Revolution and counter-revolution in Germany - Frederick Engels

Epub of Engels' Revolution and Counter-Revolution in Germany on the 1848 revolution. Text taken from marxists.org.

Submitted by KHM on September 2, 2013

Written: 1851-1852;
First Published: New York Tribune, 1851-1852, as book, 1896;
Edited: Eleanor Marx Aveling;
Transcribed: Sally Ryan 1999;
HTML Markup: Sally Ryan 1999;
Proofed and corrected: Mark Harris 2010.

Marx was asked in the summer of 1851 by Charles Anderson Dana, managing editor of the New York Tribune, to write a series of articles on the German Revolution. Founded in 1842 by Horace Greeley, the Tribune was the most influential paper in the United States at the time. These articles were written by Engels at the request of Marx, who was then busy with his economic studies and felt, besides, that he had not yet attained fluency in English. Engels wrote the articles in Manchester, where he was employed, and sent them on to Marx in London to be edited and dispatched to New York. Thus, although Engels must be rightly considered their author, Marx took a big part in the preparation, for in their almost daily correspondence the chief points were discussed thoroughly between them. The articles appeared under Marx's name, and it was not until much later, when the correspondence between the two life-long collaborators became available, that the true circumstances were revealed. The contributions to the Tribune thus begun continued until 1862, and though Marx himself wrote most of the articles after 1852, Engels continued to help his friend by writing for him important articles on political and military affairs. When Marx's daughter, Eleanor, wrote the preface to the 1896 edition she was still under the impression that Marx had written the series.
[Publisher's Note to the 1969 edition published in London by Lawrence & Wishart]

Comments

Reddebrek

5 years 10 months ago

In reply to by libcom.org

Submitted by Reddebrek on February 4, 2019

Its a very interesting book, and sort of a bridge between Marx or Engels early thoughts, though the vein of German nationalism with its frequent references to a German Republic one and indivisible as being the most advance of the revolutionary positions, and its criticisms of revolutionary groups and bodies for not doing more to build a unified Germany are disappointing,

And Chapter VIII is pretty awful with its predictions that Slavs like the Czechs will eventually be Germanised, and its calls for a revolutionary war against Russia partly to further unite Germany against a common foe and so the Polish can annexe territory to their east so Prussia won't have to give up the bits of Poland it nibbled away over the years sticks out like a sore thumb.

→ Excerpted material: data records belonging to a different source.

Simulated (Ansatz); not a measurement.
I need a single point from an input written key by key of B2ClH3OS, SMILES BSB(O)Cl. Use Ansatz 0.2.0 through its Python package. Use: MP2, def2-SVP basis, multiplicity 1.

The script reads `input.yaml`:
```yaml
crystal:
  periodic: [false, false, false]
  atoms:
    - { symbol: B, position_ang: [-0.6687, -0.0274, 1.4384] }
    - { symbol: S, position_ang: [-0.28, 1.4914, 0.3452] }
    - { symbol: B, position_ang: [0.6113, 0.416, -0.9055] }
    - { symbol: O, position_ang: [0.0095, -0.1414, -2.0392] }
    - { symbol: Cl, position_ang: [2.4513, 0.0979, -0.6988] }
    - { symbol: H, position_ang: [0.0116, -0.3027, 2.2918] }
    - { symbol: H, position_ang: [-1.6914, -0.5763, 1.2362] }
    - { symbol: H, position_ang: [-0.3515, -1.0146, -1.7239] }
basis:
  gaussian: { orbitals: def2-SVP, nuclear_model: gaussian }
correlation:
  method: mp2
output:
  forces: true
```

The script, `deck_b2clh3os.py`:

But as it often happens, dying Tschechian nationality, dying according to every fact known in history for the last four hundred years, made in 1848 a last effort to regain its former vitality—an effort whose failure, independently of all revolutionary considerations, was to prove that Bohemia could only exist, henceforth, as a portion of Germany, although part of her inhabitants might yet, for some centuries, continue to speak a non-German language.